Marco was raised by his mother, but she died just before Niccolo and Maffeo got back to Italy. As soon as the Polo men returned, they were eager to set out again, so they decided to bring along 17-year-old Marco. Kublai Khan had sent a request to the pope, asking for oil from the lamp of Jerusalem and 100 Christian missionaries. Instead, the pope sent two Dominican friars. The friars got scared and gave up partway, but the three Polos and the lamp oil traveled through the deserts of Iran and Iraq, the mountains of Afghanistan, and through the Gobi Desert, and arrived about the year 1275 at Shang-tu, at the summer court of Kublai Khan. At Shang-tu, the Khan had a palace made entirely of varnished wicker, and it was held to the ground by silk cords so that it could be picked up and moved any time.

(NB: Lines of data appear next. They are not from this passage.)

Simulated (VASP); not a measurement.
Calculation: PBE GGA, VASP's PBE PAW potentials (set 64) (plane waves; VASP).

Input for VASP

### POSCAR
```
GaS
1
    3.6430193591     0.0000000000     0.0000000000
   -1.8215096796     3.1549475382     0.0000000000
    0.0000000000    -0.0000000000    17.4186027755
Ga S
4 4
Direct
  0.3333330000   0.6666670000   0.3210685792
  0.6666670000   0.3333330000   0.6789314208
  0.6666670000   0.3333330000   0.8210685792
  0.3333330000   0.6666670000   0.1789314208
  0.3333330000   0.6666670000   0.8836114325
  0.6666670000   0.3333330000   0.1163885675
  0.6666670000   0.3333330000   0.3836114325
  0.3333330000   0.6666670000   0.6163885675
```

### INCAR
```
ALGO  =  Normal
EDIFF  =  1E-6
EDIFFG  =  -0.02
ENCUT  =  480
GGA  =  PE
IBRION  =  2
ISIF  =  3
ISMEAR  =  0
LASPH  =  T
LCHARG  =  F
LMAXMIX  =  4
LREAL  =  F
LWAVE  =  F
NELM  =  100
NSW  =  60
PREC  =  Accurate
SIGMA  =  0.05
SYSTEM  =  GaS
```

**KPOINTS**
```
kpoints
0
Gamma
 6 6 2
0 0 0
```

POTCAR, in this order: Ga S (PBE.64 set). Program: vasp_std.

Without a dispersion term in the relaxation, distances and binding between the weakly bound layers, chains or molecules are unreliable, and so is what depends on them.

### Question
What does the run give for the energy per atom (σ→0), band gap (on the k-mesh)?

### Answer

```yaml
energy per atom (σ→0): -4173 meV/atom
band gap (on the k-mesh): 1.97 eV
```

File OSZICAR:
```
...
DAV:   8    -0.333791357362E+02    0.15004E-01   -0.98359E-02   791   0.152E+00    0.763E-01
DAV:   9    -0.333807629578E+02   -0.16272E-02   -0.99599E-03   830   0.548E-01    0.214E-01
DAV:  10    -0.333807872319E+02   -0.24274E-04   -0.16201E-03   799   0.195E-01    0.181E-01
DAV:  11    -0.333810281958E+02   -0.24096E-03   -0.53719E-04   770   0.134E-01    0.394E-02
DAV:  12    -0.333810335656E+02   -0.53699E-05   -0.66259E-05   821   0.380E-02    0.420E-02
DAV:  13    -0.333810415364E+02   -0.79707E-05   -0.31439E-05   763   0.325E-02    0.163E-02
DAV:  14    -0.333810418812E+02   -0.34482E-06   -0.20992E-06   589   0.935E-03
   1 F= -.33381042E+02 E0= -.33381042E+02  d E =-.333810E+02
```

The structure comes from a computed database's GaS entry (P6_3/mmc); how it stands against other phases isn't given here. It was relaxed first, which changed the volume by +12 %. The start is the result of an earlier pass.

Kublai Khan liked young Marco. He liked that the boy could speak several languages, including Turkish, which was similar to Mongol; and he liked the fact that Marco was a talented storyteller, who told colorful tales of the places he had traveled. So he asked Marco to go on a six-month diplomatic mission and then report back on what he had seen. The Khan was so pleased with the results that he went ahead and sent Marco on these missions for the next 16 years. Marco went to Indonesia, India, Malaysia, and all over China. The Khan also made him governor of Yangzhou. Marco Polo was fascinated by many things he saw in China: They used paper money, and printing presses, and they bathed frequently. Europeans didn’t do any of these things.

But finally the Polos got homesick for Venice. It took years for the Khan to relent and let them go. He finally agreed, but only if they would escort a Mongol princess to her fiancé, the king of Persia. They delivered her safely, and three years later finally returned to Italy.

When they got back to Venice, people were fascinated by their stories of life in the East. Crowds would gather to listen to their stories. But even though they thought the stories were great, people also thought they were lies. The things the Polos described seemed impossible.

Then Venice went to war with Genoa, and Marco Polo was captured and put in jail. He shared a cell with a writer named Rustichello, a man who wrote romances and adventure stories. Marco got so bored in prison that he decided to dictate the account of his travels to Rustichello, who added a few touches and produced The Travels of Marco Polo (1298), as it’s known in English.

The book became a huge sensation, even though Europeans didn’t use the printing press yet. Many Europeans were illiterate, so the ones who could read had to read it aloud to each other. The book begins: “Emperors and kings, dukes and marquises, counts, knights, and townsfolk, and all people who wish to know the many races of men and the strange customs of the many regions of the world, take this book and have it read to you.”

Many people read The Travels of Marco Polo as entertainment, but it was also a major source of information about Asia, especially since the Mongol empire collapsed in 1350 and the land route between Europe and Asia was closed again. The book inspired Christopher Columbus to try and find a route to Asia, and he carried with him a highly annotated copy.

The English poet Samuel Taylor Coleridge read Marco Polo’s book, and he had a dream about the places described in it, so he wrote the poem “Xanadu,” which starts

In Xanadu did Kublai Khan
A stately pleasure-dome decree:
Where Alph, the sacred river ran
Through caverns measureless to man,
Down to a sunless sea.

People say that on his deathbed, Marco Polo was asked to admit that his stories were fabricated, which he denied; in fact, he said, “I didn’t tell all I saw, because no one would have believed me.”